Did IBM and 'Deep Blue' Cheat Kasparov?

[Random]

You lose the bet

http://www.scientificblogging.com/n...rcomputer_huygens_beats_human_go_professional

Whats interesting is that Huygens is a general-purpose supercomputer rather than being specially built like Deep Blue was. It's not even that big, weighing in at 60 TeraFlops. The world's fastest supercomputer is 1000 TeraFlops.

It still looks like it will be a while before a home-computer can play world-class Go.

I read the article. The computer had a nine-stone handicap (that's huge), and still managed to lose three blitz games before the final match.

Doesn't bode well for the future, but right now the computer could probably be defeated by a skilled and determined amateur in an even match.

 

[Foolmewunz]

You appear to have completely missed my point. Neither I, nor anyone else, has ever claimed that it is theoretically impossible to brute force Go. My whole point was that we will not have the computing power to do so in the forseeble future. The fact that we can use programming tricks to reduce the computing power needed does not alter that point in the slightest. Despite having been wrong about how soon Go playing computers will rival human players, I am still completely confident in saying that we do not currently, and will not in the near future (say, a few decades at least), have the computing power to calculate all possible moves in Go. Hell, we still can't even do that for chess.

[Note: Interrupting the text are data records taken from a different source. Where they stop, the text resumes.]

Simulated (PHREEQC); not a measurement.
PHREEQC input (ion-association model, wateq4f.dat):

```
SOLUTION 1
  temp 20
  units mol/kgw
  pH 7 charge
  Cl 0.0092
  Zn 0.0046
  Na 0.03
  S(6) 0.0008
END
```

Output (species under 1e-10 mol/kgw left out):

As for your claim that anything that involves a finite number of calculations will eventually be solved, that is provably false. There are absolute limits to information transfer and storage that are set by physical laws. I'm fairly sure Go doesn't come close to those limits, but it is entirely possible to construct a similar game with a finite number of moves that can never be solved by brute force, even in theory.

Any known game, then.

(And no fair counting Calvinball or Mornington Crescent. Infinite whimsical variations cannot be measured when we're not even using the same number system as the players.)

 

[Cuddles]

Any known game, then.

Well, I said it's possible to construct one because I don't know if one actually exists. I wouldn't be all that surprised if someone has invented a game like that at some point though.

(And no fair counting Calvinball or Mornington Crescent. Infinite whimsical variations cannot be measured when we're not even using the same number system as the players.)

Ah, but today is opposite day, which means that we can only count Calvinball and Mornington Crescent.